Larger wheels are usually worth it, even if they add air drag. I could write books on the important of sufficient wheel size for a job. Some would wish I had, to I'd preach it less online and hope people would get the book.


Here's a brain teaser. As if this stuff isn't complicated enough as it is.

In the video's, we see a vehicle which has the 100% traction wheels 1:1 connected to the propellor, in whichever gear ratio and blade pitch.
Now, HOW VITAL is this (1:1 or otherwise) hard link to make such speeds possible?
Could selective braking on the wheels and/or the prop seperately, to keep spin ratios in a preferable zone, make the cart "think" it's outfitted with such a physical link?
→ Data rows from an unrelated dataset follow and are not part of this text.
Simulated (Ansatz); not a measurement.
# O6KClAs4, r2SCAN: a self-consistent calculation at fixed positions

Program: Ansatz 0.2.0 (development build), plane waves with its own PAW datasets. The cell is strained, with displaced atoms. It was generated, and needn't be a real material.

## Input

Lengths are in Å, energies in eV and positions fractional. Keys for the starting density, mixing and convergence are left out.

So, the prop upon self-start wants to turn backwards but is withheld by the wheels, right? A one-way clutch on the prop could do that. But not get it turning the "wrong way" when the cart gets moving due to the force pressig against the uncooperative prop. Then, why not use an on the fly adjustable prop. Let the prop spin up while the cart is held in place. Adjust pitch to get maximum kinetic energy storage at high rpms. An additional flywheel could store some more, later to be used to boost the wheel.
Then adjust the prop pitch to the other side, effectively reversing thrust. Don't waste rpms, and crank it open. Clutch the flywheel to the wheels. Cart will accelerate, and hopefully cross the threshold after which the magic can occur without further gearing tricks. Prop speed and cart speed line up, and are from there on brake-adjusted. The flywheel is dropped, not needed for the run itself.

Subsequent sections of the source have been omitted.